Be Grateful -- In Writing
Writing and sending thank-you cards takes very little time and reaps huge rewards.
When Amy was a little girl, birthdays rocked. Mom and Dad threw elaborate parties with complicated cakes, plenty of guests and – most importantly – lots of presents.
Then there was the day after the party.
Mom sat Amy down at the table with her personalized stationery and made her write a perfect (and unique) thank-you note for every gift she received. The process, it seemed, took forever.
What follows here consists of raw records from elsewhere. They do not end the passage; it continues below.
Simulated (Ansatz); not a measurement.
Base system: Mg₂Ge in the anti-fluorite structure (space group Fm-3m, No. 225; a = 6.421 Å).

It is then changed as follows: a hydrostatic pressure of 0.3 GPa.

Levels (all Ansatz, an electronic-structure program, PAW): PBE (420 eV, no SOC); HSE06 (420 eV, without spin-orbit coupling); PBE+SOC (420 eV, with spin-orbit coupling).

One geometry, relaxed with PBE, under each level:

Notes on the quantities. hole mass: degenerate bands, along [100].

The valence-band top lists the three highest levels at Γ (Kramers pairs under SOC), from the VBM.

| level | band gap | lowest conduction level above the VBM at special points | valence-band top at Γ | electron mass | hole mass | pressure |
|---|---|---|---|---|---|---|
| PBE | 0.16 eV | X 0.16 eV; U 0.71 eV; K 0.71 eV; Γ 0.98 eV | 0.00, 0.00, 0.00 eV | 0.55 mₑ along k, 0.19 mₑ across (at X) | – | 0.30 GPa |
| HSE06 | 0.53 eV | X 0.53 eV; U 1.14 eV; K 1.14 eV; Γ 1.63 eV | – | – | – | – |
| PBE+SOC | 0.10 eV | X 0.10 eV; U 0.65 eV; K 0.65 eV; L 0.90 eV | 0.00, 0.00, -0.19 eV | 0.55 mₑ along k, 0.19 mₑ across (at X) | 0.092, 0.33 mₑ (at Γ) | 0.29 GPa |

Now that she's all grown up and has kids of her own, Amy understands the importance of the formal "thank you." What once seemed like a tedious chore is now an easy way to show appreciation and good manners. They don't have to be super-formal -- hand-written, yes, but formal, no. And this doesn't apply just to children: We grownups have a responsibility to gratefully acknowledge our gifts as well.
Here are three reasons your family should get into the thank-you card habit:
People like to feel appreciated
At the wedding of a good friend, Mark left a card with a generous amount of cash on the gift table. He never received a thank-you from his old buddy and assumed the card had been lost or stolen. He eventually asked his friend about it and was assured that the gift was received and put to good use. Shame on the newlyweds for leaving Mark in the dark!
The thank-you card is like a receipt for the gift giver. Whether it's the most wonderful thing ever or something completely useless, a gift must be acknowledged. The giver wants to know that you received the gift and that you are aware of who was kind enough to give it to you.
Bonus: When you notice the nice things people do for you, they're more likely to do it again.
A written "thank you" shows good manners
Nearly 20 years after her wedding, Mary approached the woman who gave her a beautiful handmade afghan as a gift. It was the first wedding present Mary and her husband received, yet they could not recall ever writing a proper thank-you note. When Mary sheepishly asked about it – all those years later – the gift giver replied, "No, I do not remember receiving a thank-you card from you; however, if you had sent one... now that I would remember…"
Tip: Not sure what to write? Look online for some thank-you card examples, or browse through cards at the stationery store for ideas.
Snail mail is a special treat
Thanks to email, Facebook, texting and instant messaging, old-fashioned written correspondence between friends is virtually non-existent. In any given week, how much personal mail (letters, cards) do you receive?
People love receiving mail addressed to them. A handwritten thank-you note sent via the postal service is a special treat. It offers something other than junk mail or bills to open.
Bottom line: Email and text message thank yous do not count!
Become gracious and get into the good graces of your gift givers. They'll appreciate your words of thanks, and you'll feel good about it, too.